As you read this there are about 2,000 satellites orbiting above our heads, and apart from an occasional glimpse in the night sky, they’re pretty much invisible. But they have become a huge part of everyday life on Earth. Want to find your way around? Tap a button and your phone talks to a constellation of GPS satellites. Those stunning images of Arctic sea ice and animations of ocean-churning hurricanes? Satellite-based, of course. These days, the view from orbit is so ubiquitous that most of us have probably forgotten a time when it wasn’t part of our perspective.
Over the next few years, there’s going to be even more hustle and bustle in orbit. By 2025 as many as 1,100 satellites could be launching each year—up from 365 in 2018. Just one project, SpaceX’s ambitious Starlink, aims to fly 12,000 small satellites by 2027. It and similar projects aren’t just crowding the skies—they’re delivering a host of technological upgrades meant to improve life planetside.
From mapping the planet in minute detail to simply making sure a smartphone user doesn’t get lost, satellites do a little bit of everything. And they work better in groups. These four satellite constellations each perform a synchronized function without which your life wouldn’t be—or soon won’t be—the same.
Internet access: Starlink
- Number of satellites: 60 launched; ~12,000 planned
- Manufacturer: SpaceX
- Launch dates: 2019–2027
Starlink is one of several projects aiming to create low-cost, high-speed global satellite internet that can compete with terrestrial networks while connecting far-flung rural communities. The satellites will be deployed at three different altitudes within low Earth orbit. At a little over 200 kilograms apiece, they’re relatively small as satellites go, but each batch of 60 offers up to 1 terabit per second of bandwidth, enough to stream 4K video to about 40,000 people simultaneously.

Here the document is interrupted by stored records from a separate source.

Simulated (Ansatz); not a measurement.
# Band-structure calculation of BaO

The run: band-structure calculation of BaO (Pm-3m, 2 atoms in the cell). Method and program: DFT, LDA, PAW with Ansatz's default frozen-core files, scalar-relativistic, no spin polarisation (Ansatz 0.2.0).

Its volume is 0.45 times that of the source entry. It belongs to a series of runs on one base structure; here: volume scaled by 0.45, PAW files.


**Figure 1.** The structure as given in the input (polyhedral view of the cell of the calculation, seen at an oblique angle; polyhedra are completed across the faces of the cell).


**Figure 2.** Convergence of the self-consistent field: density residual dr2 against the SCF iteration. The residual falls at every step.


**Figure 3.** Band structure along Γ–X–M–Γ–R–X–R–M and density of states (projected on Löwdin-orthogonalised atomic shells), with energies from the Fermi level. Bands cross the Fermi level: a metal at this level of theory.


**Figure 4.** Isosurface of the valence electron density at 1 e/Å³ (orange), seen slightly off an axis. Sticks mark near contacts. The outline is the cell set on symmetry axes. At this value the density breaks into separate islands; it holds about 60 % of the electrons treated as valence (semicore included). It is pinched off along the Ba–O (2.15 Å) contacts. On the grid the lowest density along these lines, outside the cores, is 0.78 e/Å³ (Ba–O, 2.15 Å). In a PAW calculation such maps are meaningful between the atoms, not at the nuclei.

Weather monitoring: GOES-R
- Number of satellites: 2 launched; 4 planned
- Manufacturer: Lockheed Martin and Harris
- Launch dates: 2016–2024
Weather forecasting isn’t just an addendum to the evening news: better predictions of severe weather can save thousands of lives. New machines sitting over the equator in geostationary orbit are pushing forecasts to the next level. In 2016, the GOES-R satellite program started monitoring clouds and water vapor using reflected solar radiation. This is different from ground-based radar methods, which send signals into the sky and analyze the returns. Two GOES (for “geostationary operational environmental satellite”) satellites have launched so far. Using onboard instruments like the Geostationary Lightning Mapper and the Advanced Baseline Imager, which collects images in 16 channels of visible, near-infrared, and infrared light, the satellites have already improved forecast lead times. The next satellite in the series, GOES-T, has had some setbacks, but all four GOES satellites are expected to be up and running by 2024.
Earth observation: Dove
- Number of satellites: 351 launched; 120 active
- Manufacturer: Planet Labs
- Launch dates: Started 2013; ongoing
While many constellations of small satellites are in the works, startup Planet Labs has one already up and running. Manufactured in house, Planet’s Dove satellites image the entire planet every day. The Doves, which have a life span of two to three years, are cubesats—small, boxy satellites weighing a few kilograms each that can be packed into a rocket and launched in batches. In 2017, the company set a record for the largest one-time deployment when it sent 88 Doves into orbit. Each Dove can take two high-resolution pictures of Earth’s surface per second, compiled into a continuously updated, searchable archive. Many of Planet Labs’ clients already rely on the images for tasks such as monitoring crop growth and health, providing military intelligence, and detecting illegal deforestation.
Positioning: GPS III
- Number of satellites: 1 launched; up to 32 planned
- Manufacturer: Lockheed Martin
- Launch dates: 2018; ongoing
GPS has been around since the 1970s in military applications. But in 2000, Bill Clinton authorized an end to “selective availability,” handing civilians access to more powerful GPS signals. Now it helps do everything from guiding tractors in fields to locating your nearest coffee shop. The GPS III satellites are the newest and best version: Lockheed Martin claims they are three times more accurate, and more resistant to malicious or accidental jamming. They can also collaborate with other positioning satellites to help give users better reception inside buildings and under tree cover. After years of delays, only one GPS III satellite has launched so far. To complete the “A block” of the constellation, nine more are scheduled to launch by 2023.